On Your Radar: Chuko Esiri

Wednesday, Dec 16, 2015

Photo of grad film student, Chuko Esiri.

Chuko Esiri

“On Your Radar” is a weekly Grad Film News segment that features a student picked at random.

Chuko is currently a thesis student at Grad Film.   We asked him a few questions and here’s what he had to say:

Where are you from and what is it like there?

I am from Nigeria; born in Warri, raised in Lagos.  I suppose my country is best described as textured.  We have over a hundred indigenous languages, half the people practice Islam - the other Christianity, it’s dry and arid to the North - verdant and damp in the South but vibrant all over.  The brightness of the people is present in their attitude, behaviour and attire.

Architecturally most of the buildings are still constructed in the colonial style – concrete, quadratic and perpendicular - which doesn’t make for an exciting aerial shot, but get on the ground and I have no doubt you’ll be taken by what you see.  My street for example: our apartment building is pink, next to it is a beige building, and next to that a blue one; all varying in age and upkeep and in between them exist these little wooden stalls and shacks people live and work out of – some places are converted ship containers  – this pattern, or lack of, runs right through the country.  Now that I think about it, it’s a microcosm for the nation as whole.  Nigeria is a street full of multi-coloured houses.   

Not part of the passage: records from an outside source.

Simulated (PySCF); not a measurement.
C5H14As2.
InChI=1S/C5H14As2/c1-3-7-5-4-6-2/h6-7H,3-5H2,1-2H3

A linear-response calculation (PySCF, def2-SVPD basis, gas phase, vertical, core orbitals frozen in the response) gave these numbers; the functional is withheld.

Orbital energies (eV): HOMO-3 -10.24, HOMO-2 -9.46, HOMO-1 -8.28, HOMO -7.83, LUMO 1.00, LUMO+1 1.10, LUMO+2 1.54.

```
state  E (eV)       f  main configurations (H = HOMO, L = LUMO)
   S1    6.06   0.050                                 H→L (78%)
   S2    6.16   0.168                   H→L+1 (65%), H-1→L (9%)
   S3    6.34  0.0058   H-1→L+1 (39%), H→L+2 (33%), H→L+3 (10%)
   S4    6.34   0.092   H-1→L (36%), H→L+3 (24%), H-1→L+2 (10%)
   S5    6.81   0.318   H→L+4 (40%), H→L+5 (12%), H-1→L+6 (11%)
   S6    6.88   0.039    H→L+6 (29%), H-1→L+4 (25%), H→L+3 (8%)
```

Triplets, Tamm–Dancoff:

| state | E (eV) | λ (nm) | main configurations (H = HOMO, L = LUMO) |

What or who is inspiring you right now and why?

I turn to classic literature for inspiration; I like to think of books as TV before TV.  Moreover, I get to shoot the stories however I want; I don’t have to cast Keira Knightley or Colin Firth.  My bookmark is currently resting about halfway through Thomas Hardy’s The Mayor of Casterbridge and before that it resided in Walter Scott’s The Bride of Larmermoor.  I like these pieces not only because of the stories themselves but also because they teach me a lot of character development and pacing.  One has to remember that even though it is a single tome we read, they were originally serialized, so pacing was extremely important. 

I recently read Rainer Rilke’s Letter’s to a Young Poet and as a writer, but more so a Grad Film student in his thesis years, I found it to be extremely liberating.  Rilke encourages poets/writers to search for the cause in their hearts and let that carry you as deeply as it can - It’s the age old question of why am I telling this story?  Only Rilke, as I interpret him, believes we ought to put those thoughts and anxieties to the side because only in finishing our story will we know why we are telling it. 

Coming into the 21st Century I occasionally listen to two podcasts – Philosophy Bites and BBC Four Thought.  I recently listened to Philip Larmarque on the former speak about literature and truth.  I found it particularly inspiring because he posits that there is no truth in literature, just the creator’s version of it.  I found this thought to be equally pertinent to the filmmaker, especially in this era of “authenticity” where people immerse themselves in worlds so their works may be as realistic as possible – but in listening to the talk and thinking about Rilke et al., I find myself using more of the thing that brought me here: my imagination.  This isn’t to indict that form of creating – I just feel, and have been guilty of this in my work, that sometimes filmmakers let reality get in the way.

I have been watching a lot of films and TV, perhaps too much and feel I’ve already taken up so much of your time so I’ll just list the last few I liked: Ayouch’s Horses of God; Rafelson’s Five Easy Pieces; Tamhane’s Court; and Crowley’s Brooklyn

In addition to the seemingly in-exhaustive list of series I already watched, the best of which is The Good Wife (and I refuse to debate this with anyone); I added Jessica Jones: the character is so brilliantly drawn, which – when you consider it’s a Marvel show – is really quite an achievement; and Master of None, which I’d describe as Seinfeld meets Truffaut.  

What has been your most rewarding experience at NYU Tisch Grad Film so far?

The most rewarding thing about NYU is the people.  Staff to pupils – we are a family.  As a product of boarding school I am used to being away from my family for long stretches and this is what my thesis year feels like.  I probably don’t call as often as I should and maybe I blow off the occasional get together to go adventuring with my buddies, but should I find myself in need of sound advice, a critical eye or a sympathetic ear, I know all three and much more can be found on the 10th Floor of 721 Broadway.